Context:
The Securities and Exchange Board of India (SEBI) has introduced a settlement scheme, effective July 21, 2025, to address violations by migrated Venture Capital Funds (VCFs) related to delayed or non-compliant winding-up of expired schemes. The scheme will remain open until January 19, 2026.
Key Features of the SEBI Settlement Scheme
Purpose:
- The scheme offers an opportunity for migrated VCFs to settle regulatory proceedings arising from:
- Failure to wind up schemes despite expiry of their liquidation period.
- Continued holding of unliquidated investments.

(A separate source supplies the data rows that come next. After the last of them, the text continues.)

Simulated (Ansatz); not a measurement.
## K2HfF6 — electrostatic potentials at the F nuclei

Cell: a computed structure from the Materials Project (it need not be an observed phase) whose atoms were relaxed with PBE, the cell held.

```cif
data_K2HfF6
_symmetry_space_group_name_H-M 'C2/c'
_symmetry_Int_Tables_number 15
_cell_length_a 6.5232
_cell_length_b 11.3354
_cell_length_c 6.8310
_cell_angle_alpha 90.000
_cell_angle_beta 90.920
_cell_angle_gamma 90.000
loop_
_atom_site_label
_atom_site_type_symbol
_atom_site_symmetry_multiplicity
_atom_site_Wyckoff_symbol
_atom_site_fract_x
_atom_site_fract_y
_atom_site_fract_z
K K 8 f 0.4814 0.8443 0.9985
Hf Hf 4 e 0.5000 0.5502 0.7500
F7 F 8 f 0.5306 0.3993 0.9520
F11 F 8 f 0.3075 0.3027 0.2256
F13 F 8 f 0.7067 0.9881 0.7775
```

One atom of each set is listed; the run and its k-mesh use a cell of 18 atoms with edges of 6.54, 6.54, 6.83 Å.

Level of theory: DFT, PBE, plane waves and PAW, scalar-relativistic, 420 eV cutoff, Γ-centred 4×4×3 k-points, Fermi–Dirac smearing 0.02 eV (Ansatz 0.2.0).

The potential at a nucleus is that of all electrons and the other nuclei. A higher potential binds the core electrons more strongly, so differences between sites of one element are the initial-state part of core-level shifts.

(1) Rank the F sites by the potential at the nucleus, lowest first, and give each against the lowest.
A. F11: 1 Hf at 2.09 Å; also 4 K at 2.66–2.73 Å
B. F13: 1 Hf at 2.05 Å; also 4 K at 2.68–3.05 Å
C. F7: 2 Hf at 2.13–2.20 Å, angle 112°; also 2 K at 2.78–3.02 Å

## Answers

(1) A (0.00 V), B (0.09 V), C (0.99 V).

- Applies specifically to VCFs that have completed migration to the Alternative Investment Fund (AIF) regime but retain legacy compliance issues.
Eligibility:
- Available to venture capital funds that:
- Were registered under the SEBI (Venture Capital Funds) Regulations, 1996, and
- Have since migrated to the SEBI (Alternative Investment Funds) Regulations, 2012.
Regulatory Background:
- SEBI mandates that schemes of VCFs must be wound up within the prescribed tenure and liquidation timelines.
- Non-compliance has led to enforcement actions, as some VCFs continue to retain assets beyond the permissible period without proper closure.
Implications for Fund Managers and Investors
- The scheme provides a regulatory exit route for funds in breach of winding-up norms without undergoing protracted litigation or penalties.
- Encourages transparency and regulatory compliance in the legacy private fund ecosystem.
- Could improve investor confidence in post-migration fund governance and pave the way for better alignment under the AIF framework.
SEBI’s Broader Strategy
- This scheme is part of SEBI’s recent moves to:
- Strengthen closure and liquidation discipline in the alternative investment space.
- Resolve long-pending cases arising from regulatory transitions.
- Promote ease of doing business and clarity in fund administration.